Continuous open metrizable image of a Polish space is Polish
If $X$ is Polish, it embeds as a $G_\delta$ in the Hilbert cube $[0,1]^\omega$. But the open map doesn't help us there, because it concerns sets around $X$. So we need an internal characterisation in terms of open sets preferably.
Well, a metrisable space is completely metrisable iff it's Čech-complete and that has the following characterisation:
$X$ has a family of open covers $\mathcal{U}_n, n \in \omega$ such that every family of closed sets $\mathcal{F}$ that has the finite intersection property and such that $$\forall n \in \omega: \exists F \in \mathcal{F}: \exists U \in \mathcal{U}_n: F \subseteq U$$ then $\bigcap \mathcal{F} \neq \emptyset$.
This compact-like property is equivalent to Čech-completeness in Tikhonov spaces and so equivalent to complete metrisability if $X$ is already known to be metrisable. It was a tempting idea to just to take the images under $g$ of these open covers for the completely metrisable $X$ to get open covers of $Y$. But $F \subseteq g[U]$ does not always imply $g^{-1}[F] \subseteq U$, so that idea didn't work either (I couldn't show the crucial property for the covers in $Y$ from that property in $X$, but maybe someone else sees an easy way to "fix" this using paracompactness or suitable refinements.
But then I found in Engelking (to find the example of non-Čech-complete space which is the open image of a Čech-complete space) the following theorem
[Pasynkov 1967]: If $f:X \to Y$ is open continuous onto $Y$ and $X$ is locally Čech-complete and $Y$ is paracompact, then $Y$ is Čech-complete.

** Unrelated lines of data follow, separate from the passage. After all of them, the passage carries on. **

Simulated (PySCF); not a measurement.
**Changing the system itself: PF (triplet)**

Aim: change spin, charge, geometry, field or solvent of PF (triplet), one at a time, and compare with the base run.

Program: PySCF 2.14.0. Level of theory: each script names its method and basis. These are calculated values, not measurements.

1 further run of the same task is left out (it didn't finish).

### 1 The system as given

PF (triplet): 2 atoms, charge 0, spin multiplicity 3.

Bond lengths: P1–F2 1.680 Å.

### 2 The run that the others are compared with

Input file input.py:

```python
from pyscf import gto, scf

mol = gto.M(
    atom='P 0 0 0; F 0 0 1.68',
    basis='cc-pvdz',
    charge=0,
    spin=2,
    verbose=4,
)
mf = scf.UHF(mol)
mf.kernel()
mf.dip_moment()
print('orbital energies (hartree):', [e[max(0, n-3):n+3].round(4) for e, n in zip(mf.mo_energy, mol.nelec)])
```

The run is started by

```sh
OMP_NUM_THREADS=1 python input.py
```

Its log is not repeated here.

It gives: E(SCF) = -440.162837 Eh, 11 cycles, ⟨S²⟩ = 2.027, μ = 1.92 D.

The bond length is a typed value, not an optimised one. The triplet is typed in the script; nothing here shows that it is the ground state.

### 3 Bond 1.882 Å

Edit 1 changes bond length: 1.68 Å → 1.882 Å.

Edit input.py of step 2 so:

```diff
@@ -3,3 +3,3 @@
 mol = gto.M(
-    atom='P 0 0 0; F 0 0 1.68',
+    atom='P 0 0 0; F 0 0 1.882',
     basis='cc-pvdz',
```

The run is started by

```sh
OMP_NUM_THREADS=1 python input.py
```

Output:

From this your desired result follows quite easily. But further on in Exercise 5.5.8 in Engelking was exactly what we need, due to Michael and earlier Hausdorff and Sierpiński (1934 resp 1930 for more restrictive classes):
Michael's 1959 version: If $f:X \to Y$ is open continuous and onto, and $X$ is completely metrisable and $Y$ is paracompact (Hausdorff) then $Y$ is completely metrisable.
The paper is: A theorem on semi-continuous set valued functions, Duke Math. J. 26 (1959), 647-651 (part of a nice series of papers on selection theorems, real classics, BTW)
This may not be the answer you want, since I am only providing further reading, but the following is a result of Hausdorff (1934).
Theorem A. If $X$ is completely metrizable, and there is a continuous open map $f:X\to Y$ from $X$ onto a metrizable space $Y$, then $Y$ is completely metrizable.
I now quote from A Note on Completely Metrizable Spaces by E. Michael, where a different proof of this result is discussed.
The simplicity of this argument contrasts strikingly with Hausdorff's complicated and lengthy proof in [H2].
So you may want to check out the details in Michael's paper. In particular, the proof discussed there goes through the notion of a "complete open sieve". It is shown (in earlier works) that a metrizable space is completely metrizable if and only if it has a complete open sieve. So, in Theorem A, $X$ has a complete open sieve, which is mapped to a complete open sieve in $Y$ under $f$, hence $Y$ is completely metrizable. I did not look further into these details, but perhaps in the setting that $X$ is Polish it is easier to describe the complete open sieve in question.
As a final remark, a generalization of Theorem A to the case that $Y$ is paracompact is given as Exercise 5.5.8(d) in General Topology by Engelking.